Delphi proposes 8,500 job cuts
By Dee-Ann Durbin
By Dee-Ann Durbin
DETROIT — Auto parts supplier Delphi Corp. unveiled a broad restructuring plan yesterday that would cut 8,500 salaried jobs and shut or sell a third of its plants worldwide. The plan asks a bankruptcy court judge to void Delphi's labor agreements in a move that sent a shudder through the auto industry.
The United Auto Workers warned "it will be impossible to avoid a long strike" if the judge agrees to void the contracts and Delphi imposes its most recent wage proposal. A strike could put General Motors Corp., Delphi's former parent and largest customer, perilously close to bankruptcy and hurt other automakers and smaller suppliers as well.
GM and Delphi have deep ties. GM accounted for just under half of Delphi's $26.9 billion in revenues last year, and is required to pay some of Delphi's pension obligations if Delphi is in bankruptcy. The world's largest automaker already is struggling with declining U.S. market share and spiraling costs and is being restructured. In a recent note to investors, Merrill Lynch analyst John Murphy estimated a Delphi strike could cost GM up to $130 million per day.
"We disagree with Delphi's approach, but we anticipated that this step might be taken," Rick Wagoner, GM's chairman and chief executive officer, said in a statement. "GM expects Delphi to honor its public commitments to avoid any disruption to GM operations."
GM said it will continue negotiating with Delphi and its unions on a wage agreement. But the UAW, which represents 24,000 of Delphi's 33,000 U.S. hourly workers, said the company's move could stall talks.

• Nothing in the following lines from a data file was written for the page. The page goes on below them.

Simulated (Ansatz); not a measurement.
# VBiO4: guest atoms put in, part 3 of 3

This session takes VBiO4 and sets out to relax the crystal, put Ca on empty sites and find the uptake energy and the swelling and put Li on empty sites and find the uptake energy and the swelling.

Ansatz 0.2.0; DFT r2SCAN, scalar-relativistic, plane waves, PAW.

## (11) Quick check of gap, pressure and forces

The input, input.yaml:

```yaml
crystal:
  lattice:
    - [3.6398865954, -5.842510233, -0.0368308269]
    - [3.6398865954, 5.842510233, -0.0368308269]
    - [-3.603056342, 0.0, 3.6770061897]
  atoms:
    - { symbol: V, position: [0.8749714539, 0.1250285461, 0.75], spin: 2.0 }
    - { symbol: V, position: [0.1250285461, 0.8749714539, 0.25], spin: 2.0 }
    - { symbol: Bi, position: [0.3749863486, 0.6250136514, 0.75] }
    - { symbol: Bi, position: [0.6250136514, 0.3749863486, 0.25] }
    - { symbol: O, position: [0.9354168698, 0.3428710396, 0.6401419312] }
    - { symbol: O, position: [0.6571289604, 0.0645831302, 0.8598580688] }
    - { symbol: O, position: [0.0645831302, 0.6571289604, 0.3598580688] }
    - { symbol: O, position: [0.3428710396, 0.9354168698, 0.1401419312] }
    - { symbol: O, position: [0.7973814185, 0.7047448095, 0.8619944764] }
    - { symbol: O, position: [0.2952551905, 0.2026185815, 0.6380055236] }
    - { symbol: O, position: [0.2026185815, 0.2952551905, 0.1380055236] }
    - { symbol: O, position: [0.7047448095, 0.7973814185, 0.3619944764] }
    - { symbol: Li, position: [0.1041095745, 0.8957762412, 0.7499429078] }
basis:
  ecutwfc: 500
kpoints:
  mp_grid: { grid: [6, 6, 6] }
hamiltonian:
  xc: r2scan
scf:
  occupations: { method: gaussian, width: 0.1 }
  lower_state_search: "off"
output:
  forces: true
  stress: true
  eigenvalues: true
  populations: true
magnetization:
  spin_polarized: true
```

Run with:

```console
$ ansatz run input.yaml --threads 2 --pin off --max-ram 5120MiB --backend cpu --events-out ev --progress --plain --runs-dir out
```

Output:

"Indeed, today it appears there is no basis for continuing discussions," the UAW said in a statement.
"Delphi's misuse of the bankruptcy procedure to circumvent the collective bargaining process and slash jobs and wages and drastically reduce healthcare, retirement and other hard-won benefits or eliminate them altogether is a travesty and a concern for every American."
Troy, Mich.-based Delphi filed for bankruptcy in October. The company said it intends to emerge from bankruptcy during the first half of 2007. To meet that goal, it plans to exit certain product lines and sell or close one third of its non-core plants globally by 2008, including 21 of its 29 U.S. plants.
But unions could stand in its way. The International Union of Electronic Workers-Communications Workers of America, which represents 8,000 Delphi hourly workers, has already voted to strike if the contracts are thrown out, and the UAW could do the same.
Delphi's motion to void its labor contracts was widely expected. The company says it was saddled with uncompetitive labor agreements when it was spun off from GM in 1999. In its court filing, it says it pays workers $78.63 per hour in wages and benefits, or more than three times more than the average auto supplier.
Delphi, GM and its unions spent months negotiating but were unable to reach a wage agreement.
Under its most recent proposal, which was rejected by the UAW and other unions, Delphi proposed dropping pay for current hourly workers to $22 per hour from $27 per hour through September 2007, then to $16.50 an hour.
Delphi also plans to cut 25 percent of its global salaried work force, or around 8,500 workers, including up to 40 percent of its corporate officers. Delphi said that measure should save $450 million per year.